How Life Skills are Super Powers

I was asked the question: If you were a superhero, what would be your hidden superpower?

My superpowers seem to be a bit diverse. I’m not sure what I would pick to be the one I’d be stuck with forever.

   The first superpower seems to be that I can make a meal out of practically nothing. All too often, I’ve gone to fix supper and found “Old Mother Hubbard’s Cupboards” in my kitchen. (if you don’t remember the nursery rhyme, you’ll have to look it up!) 

   However, my family has never gone to bed hungry. I’ve always been able to turn a few leftovers, some noodles and a bit of something into a meal. Now, granted, the meal isn’t always worthy of blue ribbon awards, but it is edible.

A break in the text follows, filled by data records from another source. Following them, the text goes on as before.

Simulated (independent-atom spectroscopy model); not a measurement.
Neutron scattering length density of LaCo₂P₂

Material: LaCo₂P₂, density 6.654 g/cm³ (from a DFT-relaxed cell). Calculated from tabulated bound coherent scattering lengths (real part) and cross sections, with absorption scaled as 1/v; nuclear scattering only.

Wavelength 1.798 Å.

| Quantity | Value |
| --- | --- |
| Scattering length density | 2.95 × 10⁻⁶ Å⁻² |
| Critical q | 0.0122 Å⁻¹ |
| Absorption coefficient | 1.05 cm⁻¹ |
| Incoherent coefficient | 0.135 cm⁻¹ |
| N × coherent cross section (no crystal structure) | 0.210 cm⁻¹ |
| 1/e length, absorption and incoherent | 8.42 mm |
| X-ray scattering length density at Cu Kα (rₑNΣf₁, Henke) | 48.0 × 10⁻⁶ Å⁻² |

  The second superpower is an ability to have complete strangers tell me their innermost thoughts. There are times when I’ve felt that I must have “tell me your secrets” tattooed across my forehead. I’m pretty sure the confessions I’ve heard have not all been shared with a priest. And I don’t remember ever starting a conversation by asking “What’s something you need to tell me?”

   I’ve heard about people’s diets, unfaithful spouses, special recipes, family dinners, problem children, you name it. I’m sure you’ve heard those stories too, but I’ll bet mostly from friends and family members. Not somebody sitting in the waiting room of a doctor’s office. Not from the lady in line at the checkout counter. Not from the bank teller.


   The third superpower has to be a complete inability to balance a checkbook. Honestly, no matter what I do the numbers never work out. I write in the check amounts when I pay bills. I save my receipts from the store cashiers. I keep my ATM withdrawal notes. I write all those things down. But my math allergy kicks in when I pull out the calculator and the bank statement.

   Thank goodness I am married to a wonderfully detailed man. My husband has not only straightened out my bank balances, he’s been able to decipher my short hand. You know, groc equals groceries, wd equals withdrawal,  util equals city utilities.

   He has taken over the accounting responsibilities at our house and while he doesn’t particularly enjoy them, he is much better suited to the task than I am. At least I don’t break out in hives on a monthly basis now!


   I think my fourth superpower is one that all parents have. It’s the innate communication skill developed by raising children. I can tell when a child is lying. I can understand mumble and chew. I can make Halloween costumes out of old clothes. I can walk through a disaster area bedroom and wake a teenager from slumber. I can listen to trials and tribulations of school, and know when to offer advice and when to keep my mouth shut.


Do I have to pick one superpower to capitalize on? I sure hope not, as they have all served great purpose in my life. I’m not certain of the actual purpose. But I do know they make me the person I am and I’m good with that! If nothing else, my life is a continuing adventure!